The manner in which the state does business with the private sector is one of the recurring themes in the annual reports of the Auditor General. By far, the most lucrative contracts for goods and services including those that have to do with the building of roads, schools and bridges, the maintenance of property and the supply of drugs for the health system, books for schools and such other requirements as may arise from time to time, are under the control of the government.
There are rules governing the administration of these processes, rules of Tender that set out procedures for assigning state contracts to the private sector.
Most of what the Auditor General usually has to say about the manner in which contracts are awarded is not complimentary. For example, there are these ill-explained cases of private contractors of one sort or another being overpaid; being paid monies to the full extent of the contract even before the commencement of the contract and the cynical manipulation of Tender procedures in a manner that sets aside the rules of Tender.
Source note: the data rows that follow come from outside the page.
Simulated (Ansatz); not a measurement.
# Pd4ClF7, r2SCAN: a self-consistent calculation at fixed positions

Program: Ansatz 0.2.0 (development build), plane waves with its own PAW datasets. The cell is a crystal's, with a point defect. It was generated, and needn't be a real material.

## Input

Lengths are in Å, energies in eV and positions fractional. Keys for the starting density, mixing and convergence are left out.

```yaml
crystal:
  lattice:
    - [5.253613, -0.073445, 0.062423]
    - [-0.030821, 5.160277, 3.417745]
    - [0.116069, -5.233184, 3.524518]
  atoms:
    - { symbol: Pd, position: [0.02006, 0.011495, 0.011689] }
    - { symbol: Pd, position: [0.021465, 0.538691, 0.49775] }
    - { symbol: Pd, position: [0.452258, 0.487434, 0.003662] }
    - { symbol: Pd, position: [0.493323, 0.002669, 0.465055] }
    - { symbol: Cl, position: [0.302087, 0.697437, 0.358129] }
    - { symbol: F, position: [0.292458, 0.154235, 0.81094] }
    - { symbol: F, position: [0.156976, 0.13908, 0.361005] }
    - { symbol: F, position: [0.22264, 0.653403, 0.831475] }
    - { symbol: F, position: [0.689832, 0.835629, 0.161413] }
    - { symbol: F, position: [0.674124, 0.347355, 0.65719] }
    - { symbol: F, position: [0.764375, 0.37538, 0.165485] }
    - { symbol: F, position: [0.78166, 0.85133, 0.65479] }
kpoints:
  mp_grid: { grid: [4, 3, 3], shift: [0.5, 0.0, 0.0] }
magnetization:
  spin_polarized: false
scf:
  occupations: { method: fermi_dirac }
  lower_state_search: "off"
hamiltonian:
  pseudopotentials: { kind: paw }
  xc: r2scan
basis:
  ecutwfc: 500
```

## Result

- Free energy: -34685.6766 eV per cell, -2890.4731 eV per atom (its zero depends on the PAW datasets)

The Auditor General, of course, rarely ever sets down on paper definitive conclusions regarding what these departures from procedure might mean though it is not difficult in quite a few instances to detect flagrantly corrupt practices that involve collusion between well-placed government officials and private contractors to steal from the public purse.
Invariably, there is no consequence for these unlawful acts. They ‘roll over’ from one year to the next and every year millions of our tax dollars disappear down black holes of graft and corruption. It is the Auditor General’s role to enlighten rather than to prosecute. It is the role of the National Assembly to take these matters further, to seek to have both state officials and private contractors account for the annual disappearance of millions of dollars of public funds. That, too, never happens though it can now be argued that given their single seat majority in Parliament the opposition political parties have no excuse for not holding government to account for the manner in which public funds are spent.
One may well ask as well whether there is not a role here for the various private sector bodies – like the Private Sector Commission, the Georgetown Chamber of Commerce and the various Regional Chambers, the Guyana Manufacturers Association, the Guyana Association of Professional Engineers and the various other private sector bodies. Granted, many of the contractors who do business with government possess political rather than professional connections. That still does not say, however, that the various business and professional bodies which presumably get to know of the Auditor General’s revelations cannot raise their voices against these malpractices. After all, organizations like the Private Sector Commission are usually pretty glib in making pronouncements on other matters which are germane to their interests.
By the same token why is there usually such patent official indifference to those cases cited in the Auditor General’s Report in which complicity in procedures that reek of suspicion can be narrowed down to particular individuals who, year after year, escape without even so much as a rap on the knuckles.
On those occasions, when private sector officials agree to speak (off the record, of course) about these issues, they tend to blame the government; their point being that unless you go along with one dirty deal or another you tend to get cut out of the loop and your business suffers. Apart from the fact that no one is under any compulsion to become part of any shady deal, the business houses may just wish to remind themselves that the ensuing rip off sometimes tears a great big hole in the very heart of the society and that the task of repairing the damage almost invariably has to be undertaken by the taxpayer.